1. Spring on Park Avenue. It’s basically the best.
2. Until of course it’s the worst and downpours for the better half of the weekend, causing all the bugs to crawl up from the ground, through your pipes, and you wake up at 6AM on Tuesday morning to a cockroach on your bathroom floor. Yes, I might have died a million deaths in that moment. He was large (upwards of 2 inches) and in charge, and was roaming around like he owned the place. Little does he know, an exterminator is on his way this AM to clear out the rest of his roach family. There is zero tolerance for arthropods in this apartment. ZERO.
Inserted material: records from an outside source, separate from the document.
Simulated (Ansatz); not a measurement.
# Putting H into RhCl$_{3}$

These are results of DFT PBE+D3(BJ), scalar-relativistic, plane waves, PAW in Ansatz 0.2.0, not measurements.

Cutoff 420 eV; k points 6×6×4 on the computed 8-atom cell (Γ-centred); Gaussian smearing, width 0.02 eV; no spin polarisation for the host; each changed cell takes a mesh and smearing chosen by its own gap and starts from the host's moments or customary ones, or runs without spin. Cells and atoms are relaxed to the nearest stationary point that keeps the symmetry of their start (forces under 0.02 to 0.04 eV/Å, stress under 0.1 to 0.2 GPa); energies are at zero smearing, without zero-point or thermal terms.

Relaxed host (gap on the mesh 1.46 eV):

3. Sometimes I think The.Boy forgets that I’m a real girl. Like when he looked at me in shock when I told him that I bought four dresses and three pairs of shoes online for our engagement photos this Sunday. I mean, necessary. Am I right? Besides, I’ll probably return
most of the a few things. Maybe.
4. I also booked a hair appointment and a makeup session at Sephora. But those will be our little secret…
5. If I made this my wedding invitation, how many people do you think would be offended?
6. Kind of in love with these paper heart garlands on Etsy but also kind of on the fence because I feel like I could make them myself. If I had any semblance of patience for anything that isn’t edible. Like, I could spend hours making pie crusts but tell me to fold laundry for 20 minutes and I am out.
7. So, apparently May is salad month. Kind of ironic that it directly follows grilled cheese month. But also kind of glorious. At least, I know my arteries are jumping for joy.
8. Because the program that I’m in at school is run by three different institutions, we are going to have to move from our current housing situation to that of one of the other institutions this summer. I went to look at some of the available apartments yesterday. And some of them DON’T HAVE OVENS. They have a stove and a space below it where an oven should be. But NO OVEN. I find this baffling.
9. Between that and the cockroach…I may be having a nervous breakdown.
10. Come August, there is a high chance you will find me handcuffing myself to my apartment door in protest. Be prepared.